Liuwa Plain National Park
One of Zambia’s most remote national parks, Liuwa Plain, lies west of the upper Zambezi River, close to the border with Angola. It’s made up of vast grasslands with a smattering of pans, dotted here and there with palms and clumps of Kalahari woodland.
As with much of northern Zambia, large areas of the park are flooded during the rainy season (December to April), and even in the drier winter months, it’s difficult to reach and explore.
Those who can find a way there often feel like they have the entire park to themselves. With its abundant wildlife, panoramic views, and genuinely low visitor numbers, Liuwa Plain exudes tranquility and a sense of total, magical isolation.
Highlights of Liuwa Plains National Park in Zambia
Liuwa Plains most prominent single attraction is its annual Blue wildebeest migration. Comprising an estimated 40,000 animals or more, it’s the second-largest of its kind in the world.
The migration takes place around November each year as rising water levels force the herds southeast in search of fresh grazing. Liuwa Plains birdlife is another major draw, with some of its pans holding water year-round.
These pans attract a surprisingly large variety of species, including marabou and saddle-billed storks, spoonbills, and herons, plus a noteworthy bird rarely found in groups elsewhere – the Slaty egret. Another notable highlight is the hyena population. Estimated at around 600, they take the top spot as Liuwa’s apex predator.
Practical Advice for a Liuwa Plain Safari
- The best time to visit Liuwa Plain National Park for holiday is in November, when the wildebeest migration starts to gather steam. It’s also the last chance to catch the best game viewing before the ensuing rains render the network of dirt tracks impassable.
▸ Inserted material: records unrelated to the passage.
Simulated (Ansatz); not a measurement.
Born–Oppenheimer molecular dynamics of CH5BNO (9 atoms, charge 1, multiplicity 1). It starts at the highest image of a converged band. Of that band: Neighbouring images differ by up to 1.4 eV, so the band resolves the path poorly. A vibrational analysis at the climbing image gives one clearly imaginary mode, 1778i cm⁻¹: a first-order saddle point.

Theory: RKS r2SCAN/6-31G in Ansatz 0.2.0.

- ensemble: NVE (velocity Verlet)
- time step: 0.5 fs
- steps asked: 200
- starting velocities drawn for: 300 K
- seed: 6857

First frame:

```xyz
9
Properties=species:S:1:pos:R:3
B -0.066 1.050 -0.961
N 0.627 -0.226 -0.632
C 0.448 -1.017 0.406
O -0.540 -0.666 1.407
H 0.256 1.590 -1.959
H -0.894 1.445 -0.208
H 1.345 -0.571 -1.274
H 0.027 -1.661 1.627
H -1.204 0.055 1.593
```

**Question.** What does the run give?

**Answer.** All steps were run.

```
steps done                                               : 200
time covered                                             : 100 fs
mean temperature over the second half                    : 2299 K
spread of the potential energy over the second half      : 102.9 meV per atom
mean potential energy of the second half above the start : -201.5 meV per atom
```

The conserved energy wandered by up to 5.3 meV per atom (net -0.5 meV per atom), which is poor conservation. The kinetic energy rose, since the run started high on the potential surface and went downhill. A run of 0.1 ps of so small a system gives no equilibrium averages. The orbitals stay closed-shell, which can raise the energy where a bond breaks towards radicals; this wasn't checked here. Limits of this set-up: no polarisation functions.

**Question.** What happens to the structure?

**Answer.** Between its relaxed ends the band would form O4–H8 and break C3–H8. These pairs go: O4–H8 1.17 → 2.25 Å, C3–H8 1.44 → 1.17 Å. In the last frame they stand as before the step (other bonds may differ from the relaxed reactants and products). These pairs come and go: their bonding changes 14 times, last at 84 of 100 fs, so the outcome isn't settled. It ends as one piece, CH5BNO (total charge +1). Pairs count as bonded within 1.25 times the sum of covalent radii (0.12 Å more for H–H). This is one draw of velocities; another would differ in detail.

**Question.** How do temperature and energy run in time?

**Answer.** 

- The park is closed to self-drive travellers between December and May, with wet-season access by fly-in Zambia safaris only. Accommodation is limited to one very luxurious lodge, which operates most of the year, and a handful of basic seasonal campsites dotted along the wildebeest migration route. Permits (and a map of the park’s 4×4 network) are available from the town of Kalabo, south of the park.